Since my Sunday School years, I have been taught to memorize Bible verses.
Memorize this one for when you’re feeling lonely. Memorize that one for when you need encouragement. This one’s to remind you where you came from; that one’s to remind you where you’re going. Stay strong – stay in the Word! Hold God’s words dear to your heart; house them deep inside and he will never leave you. If you’re ever in prison you can count on these words to carry you through. Haven’t you ever heard the stories of the persecuted hanging onto Scripture as if their very lives depended on it?
Because they did. And yours does too. Quick! Memorize before you’re in a situation where all you have to subsist on is your memory of the Bible! What, you haven’t memorized any Bible verses?
What kind of Christian doesn’t memorize Scripture?

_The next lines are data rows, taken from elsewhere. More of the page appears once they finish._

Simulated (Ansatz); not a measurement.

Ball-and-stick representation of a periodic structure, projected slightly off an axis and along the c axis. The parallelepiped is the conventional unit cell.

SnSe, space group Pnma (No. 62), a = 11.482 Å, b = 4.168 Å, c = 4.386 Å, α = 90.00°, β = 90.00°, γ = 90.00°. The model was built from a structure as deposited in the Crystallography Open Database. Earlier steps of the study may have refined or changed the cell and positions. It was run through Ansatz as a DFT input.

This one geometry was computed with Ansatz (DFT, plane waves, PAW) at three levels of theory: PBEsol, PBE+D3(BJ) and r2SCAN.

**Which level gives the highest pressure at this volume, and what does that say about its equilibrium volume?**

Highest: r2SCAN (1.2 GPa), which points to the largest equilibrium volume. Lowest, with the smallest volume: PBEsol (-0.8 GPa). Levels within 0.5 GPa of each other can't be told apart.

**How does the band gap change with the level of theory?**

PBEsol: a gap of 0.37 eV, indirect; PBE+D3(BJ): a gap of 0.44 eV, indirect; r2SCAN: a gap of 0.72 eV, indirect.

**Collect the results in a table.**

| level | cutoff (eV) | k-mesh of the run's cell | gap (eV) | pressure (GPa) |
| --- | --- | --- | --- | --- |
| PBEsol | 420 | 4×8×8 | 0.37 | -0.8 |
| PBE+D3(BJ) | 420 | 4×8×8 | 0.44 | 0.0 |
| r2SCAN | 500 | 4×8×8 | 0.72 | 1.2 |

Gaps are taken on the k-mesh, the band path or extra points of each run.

All you have to do is meditate. Sit with God’s word for a few minutes or hours. Eventually it will become part of your soul and when you are prompted, you will be amaze everyone with your steel-trap of a mind.
Okay. Um, “The Lord Is My Shepherd. I shall not want. He makes me lie down in green pastures… he does something something about water – leads me beside the cool streams – and then he soothes… my… soul? I am walking through the valley of the death. Okay, that’s wrong. How about this one: Love God with all your mind and all your heart and all your soul and every fiber of your being. No. Not right. How about: I can do all things through God – no, Christ – who supports me. No, wait. Strengthens me. Boom. Got one right. Philippians 4:13. Right? RIGHT?”
Memorization is hard, y’all.
Clearly I’m not a good Christian; I haven’t taken the time to memorize Scripture. I can’t even recite the 23rd Psalm, for goodness’ sake. Clearly it’s not in my heart. Clearly I haven’t taken the time to meditate sufficiently.
That’s true. I have a hard time with meditation. My mind never really focuses on one thing. Memorization used to be easier when I was younger; now I can’t remember much if it’s not written down, save for song lyrics to old tunes from the 70s and 80s that seeped in when I rode around in my parents’ car every day.
But that’s no excuse. My selfish life gets in the way of me fully surrendering to God’s word; if I really wanted to I’d let it in. I know I fail in this regard.
The thing is, I still love God. I have not memorized great portions of his word to be spat out on command, but I feel like he knows I take what he has to teach me seriously. But because I haven’t memorized a significant portion of Scripture, I have the sneaking suspicion that a major source of my sin is that I don’t really take his word seriously.
That, my friends, is something to meditate on. And pray about. I recently read that “Only through prayer can we exchange our independent selfishness for the gracious inner workings of God.” I am on board with this statement. So many times have I caught myself going through the motions of prayer, trying to learn something meaningful for Bible study or putting on the façade of being a good Christian so that God, but ultimately other Christians, will be pleased with me. And then I fall down, dramatically. I missed the point.
I’m willing to call out my imperfections, the places where I could do better. God knows about them, after all. He is the only one to whom that matters.
In the meantime, I have to deal with this memorization business. I know it says in the Bible that we should memorize and meditate on God’s Word. I mean, I think it does, right?